Black Friday is especially successful online, where the tradition is most established. The eBay platform, for example, is this week offering discounts of up to 60% and free delivery: from watches to smartphones, televisions, fashion, accessories... Black Friday is a key day for the platform that, in 2002, sold its first fashion product in Spain: a case for a Rolex watch. Today, 15 years later, the US firm sells a wristwatch every four minutes and its best-selling article is a screen protector for the iPhone 6. "If we extrapolate this to large purchases, we see that a lot happens in 60 seconds, a lot of sales," says Susana Voces, the managing director of eBay Spain and Italy, during the talk she gave in the Epson headquarters in Sant Cugat del Vallès.
An expert in ecommerce after 10 years in the company, her trajectory is intimately tied to online sales, as previously she was sales and business development manager for PayPal in Spain and Portugal. From her perspective, Voces tells VIA Empresa about the recent evolution of the big marketplace and she even gives a few predictions for where the sector is going in the future.
Ebay began in 1995. What condition is the business in today?

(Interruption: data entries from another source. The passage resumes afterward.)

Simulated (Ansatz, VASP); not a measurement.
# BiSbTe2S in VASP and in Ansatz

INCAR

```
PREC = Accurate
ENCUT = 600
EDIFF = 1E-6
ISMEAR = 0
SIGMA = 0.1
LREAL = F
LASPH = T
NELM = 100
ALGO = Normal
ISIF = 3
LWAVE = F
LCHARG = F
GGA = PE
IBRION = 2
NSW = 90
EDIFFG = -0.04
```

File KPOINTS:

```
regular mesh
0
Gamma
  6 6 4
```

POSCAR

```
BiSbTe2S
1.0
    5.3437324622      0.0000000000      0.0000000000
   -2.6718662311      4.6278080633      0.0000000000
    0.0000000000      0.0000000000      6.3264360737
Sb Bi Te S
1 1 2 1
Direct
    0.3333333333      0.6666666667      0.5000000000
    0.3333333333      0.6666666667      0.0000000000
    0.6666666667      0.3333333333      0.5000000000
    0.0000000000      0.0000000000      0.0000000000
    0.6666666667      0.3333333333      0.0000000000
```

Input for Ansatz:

Ebay is one of the few businesses that is a veteran of ecommerce; there are few firms that can say that. It has evolved a lot because it was set up as a company to sell used goods at auction, but right now 87% of its products have a fixed price and more than 80% are new products. We have millions of vendors, in the end we are a marketplace with millions of vendors on the platform. We have 168 million buyers in the world and we are active in 190 countries. Our aim as a company is to invest a lot in technology and innovation to create positive experiences and to be able to attract all these products our vendors, companies or individuals have for sale, for the millions of buyers. This is how we have evolved and the latest figures for eBay show that we are still growing and evolving. We are in a sector that is growing a lot and our aim is always to do things better.
"We want to be the first place the consumer thinks of, so that when they want to buy something it is eBay that comes to mind"
How has the arrival of other players like Amazon or Wallapop affected eBay?
This is a sector that is growing and competition is always positive. The growth rate of ecommerce in Spain is 7% and on a global scale it is just as high, which makes it normal that it should attract competition. We want to be eBay. And eBay does not do everything nor is it everything; it is a platform that wants to be a partner for vendors around the world and to connect with buyers. We want to be the first place the consumer thinks of, so that when they want to buy something it is eBay that comes to mind. Our aim is for the vendors to make money along with us. Today we are working to create optimal user experiences, we have to invest because the buyer wants shopping to be increasingly easy: buying with voice commands, instant payments, for the product to arrive as quickly and safely as possible. And we have to invest to be the best in doing this, the other players have other things to do and we want to be what we are doing.
You refer a lot to artificial intelligence and the application of natural language to the sector. Is that the future, or is it already part of eBay?
In the case of artificial intelligence, it is something that sounds good but also something we are not quite sure about, even though we are applying it every day. The fact that the experience is increasingly more personal, that when I go to my home page everything is adapted and customised for me, that means artificial intelligence is being applied to what the consumer wants. On eBay in the United States we are now launching a service that recognises products through images: people will no longer have to search by keywords but will be able to find anything they want on the net by taking a photo and searching for it on eBay. And with GoogleHome, we will be able to talk to the platform because that is something the user wants. Our advantage is that we have more than a billion articles, and what we have to do is to order them in a way so that when the user is looking for something in particular, they find it as easy as possible.
A billion articles also implies data in its billions. How does big data influence the business?
In the end, data, artificial intelligence, is tied to the management of data and that is something a lot of companies have to deal with: the Internet has allowed us to gather a lot of data that we have not known how to process adequately. Artificial intelligence means ordering these data to create patterns and analysis that will go on to allow the experiences we were talking about earlier.
"If we do not understand ecommerce, if we do not know how to connect with the public, we lose market opportunities"
In your talk you spoke a lot about the figure of Laura as an example of the buyer of the future.
Yes, because in 2020, some 50% of purchases in developed countries will be by Millenials and Generation Z, who are the people now between 16 and 20. As for ecommerce, it is true that when it began it was more masculine in nature and of a higher social class, but now it is increasingly for everyone, and I think women always take more purchasing decisions than men. What I see now is that online shopping can be more feminine and younger and that if we do not understand that, if we do not connect with that public, we will lose market opportunities.
Spanish vendors on eBay sell more than 12.6 million items every year and 12 of them make sales of more than a million euros a year.
There are things we need to improve, because we have a lot of fledgling companies for which we are a great distribution platform. Our difference from competitors is that we do not develop products nor compete with the companies that do, we are partners of these companies. It is what we want to be.